Re: Best Practice to add a node in a Cluster

2015-04-27 Thread Neha Trivedi
Thans Arun !

On Tue, Apr 28, 2015 at 9:44 AM, arun sirimalla  wrote:

> Hi Neha,
>
>
> After you add the node to the cluster, run nodetool cleanup on all nodes.
> Next running repair on each node will replicate the data. Make sure you
> run the repair on one node at a time, because repair is an expensive
> process (Utilizes high CPU).
>
>
>
>
> On Mon, Apr 27, 2015 at 8:36 PM, Neha Trivedi 
> wrote:
>
>> Thanks Eric and Matt :) !!
>>
>> Yes the purpose is to improve reliability.
>> Right now, from our driver we are querying using degradePolicy for
>> reliability.
>>
>>
>>
>> *For changing the keyspace for RF=3, the procedure is as under:*
>> 1. Add a new node to the cluster (new node is not in seed list)
>>
>> 2. ALTER KEYSPACE system_auth WITH REPLICATION =
>>   {'class' : 'NetworkTopologyStrategy', 'dc1' : 3};
>>
>>
>>1. On each affected node, run nodetool repair
>>
>> .
>>
>>2. Wait until repair completes on a node, then move to the next node.
>>
>>
>> Any other things to take care?
>>
>> Thanks
>> Regards
>> neha
>>
>>
>> On Mon, Apr 27, 2015 at 9:45 PM, Eric Stevens  wrote:
>>
>>> It depends on why you're adding a new node.  If you're running out of
>>> disk space or IO capacity in your 2 node cluster, then changing RF to 3
>>> will not improve either condition - you'd still be writing all data to all
>>> three nodes.
>>>
>>> However if you're looking to improve reliability, a 2 node RF=2 cluster
>>> cannot have either node offline without losing quorum, while a 3 node RF=3
>>> cluster can have one node offline and still be able to achieve quorum.
>>> RF=3 is a common replication factor because of this characteristic.
>>>
>>> Make sure your new node is not in its own seeds list, or it will not
>>> bootstrap (it will come online immediately and start serving requests).
>>>
>>> On Mon, Apr 27, 2015 at 8:46 AM, Neha Trivedi 
>>> wrote:
>>>
 Hi
 We have a 2 Cluster Node with RF=2. We are planing to add a new node.

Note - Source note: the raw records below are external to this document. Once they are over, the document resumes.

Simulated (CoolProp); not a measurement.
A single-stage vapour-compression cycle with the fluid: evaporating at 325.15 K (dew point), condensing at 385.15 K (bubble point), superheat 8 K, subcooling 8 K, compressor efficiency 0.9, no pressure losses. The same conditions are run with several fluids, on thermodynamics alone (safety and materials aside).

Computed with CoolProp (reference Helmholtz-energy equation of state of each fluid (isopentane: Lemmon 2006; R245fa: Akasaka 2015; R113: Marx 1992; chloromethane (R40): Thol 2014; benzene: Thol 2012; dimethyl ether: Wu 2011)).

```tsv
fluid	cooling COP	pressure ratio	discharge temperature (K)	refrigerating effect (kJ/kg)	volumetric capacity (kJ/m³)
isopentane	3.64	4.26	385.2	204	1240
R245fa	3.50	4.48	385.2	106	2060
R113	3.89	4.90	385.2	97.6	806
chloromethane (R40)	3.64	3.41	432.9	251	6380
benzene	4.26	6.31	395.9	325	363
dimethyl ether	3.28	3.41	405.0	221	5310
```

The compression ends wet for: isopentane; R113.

 Should we change RF to 3 in the schema?
 OR Just added a new node with the same RF=2?

 Any other Best Practice that we need to take care?

 Thanks
 regards
 Neha


>>>
>>
>
>
> --
> Arun
> Senior Hadoop/Cassandra Engineer
> Cloudwick
>
> Champion of Big Data (Cloudera)
>
> http://www.cloudera.com/content/dev-center/en/home/champions-of-big-data.html
>
> 2014 Data Impact Award Winner (Cloudera)
>
> http://www.cloudera.com/content/cloudera/en/campaign/data-impact-awards.html
>
>


Re: Best Practice to add a node in a Cluster

2015-04-27 Thread arun sirimalla
Hi Neha,


After you add the node to the cluster, run nodetool cleanup on all nodes.
Next running repair on each node will replicate the data. Make sure you run
the repair on one node at a time, because repair is an expensive process
(Utilizes high CPU).




On Mon, Apr 27, 2015 at 8:36 PM, Neha Trivedi 
wrote:

> Thanks Eric and Matt :) !!
>
> Yes the purpose is to improve reliability.
> Right now, from our driver we are querying using degradePolicy for
> reliability.
>
>
>
> *For changing the keyspace for RF=3, the procedure is as under:*
> 1. Add a new node to the cluster (new node is not in seed list)
>
> 2. ALTER KEYSPACE system_auth WITH REPLICATION =
>   {'class' : 'NetworkTopologyStrategy', 'dc1' : 3};
>
>
>1. On each affected node, run nodetool repair
>
> .
>
>2. Wait until repair completes on a node, then move to the next node.
>
>
> Any other things to take care?
>
> Thanks
> Regards
> neha
>
>
> On Mon, Apr 27, 2015 at 9:45 PM, Eric Stevens  wrote:
>
>> It depends on why you're adding a new node.  If you're running out of
>> disk space or IO capacity in your 2 node cluster, then changing RF to 3
>> will not improve either condition - you'd still be writing all data to all
>> three nodes.
>>
>> However if you're looking to improve reliability, a 2 node RF=2 cluster
>> cannot have either node offline without losing quorum, while a 3 node RF=3
>> cluster can have one node offline and still be able to achieve quorum.
>> RF=3 is a common replication factor because of this characteristic.
>>
>> Make sure your new node is not in its own seeds list, or it will not
>> bootstrap (it will come online immediately and start serving requests).
>>
>> On Mon, Apr 27, 2015 at 8:46 AM, Neha Trivedi 
>> wrote:
>>
>>> Hi
>>> We have a 2 Cluster Node with RF=2. We are planing to add a new node.
>>>
>>> Should we change RF to 3 in the schema?
>>> OR Just added a new node with the same RF=2?
>>>
>>> Any other Best Practice that we need to take care?
>>>
>>> Thanks
>>> regards
>>> Neha
>>>
>>>
>>
>


-- 
Arun
Senior Hadoop/Cassandra Engineer
Cloudwick

Champion of Big Data (Cloudera)
http://www.cloudera.com/content/dev-center/en/home/champions-of-big-data.html

2014 Data Impact Award Winner (Cloudera)
http://www.cloudera.com/content/cloudera/en/campaign/data-impact-awards.html


Re: Best Practice to add a node in a Cluster

2015-04-27 Thread Neha Trivedi
Thanks Eric and Matt :) !!

Yes the purpose is to improve reliability.
Right now, from our driver we are querying using degradePolicy for
reliability.



*For changing the keyspace for RF=3, the procedure is as under:*
1. Add a new node to the cluster (new node is not in seed list)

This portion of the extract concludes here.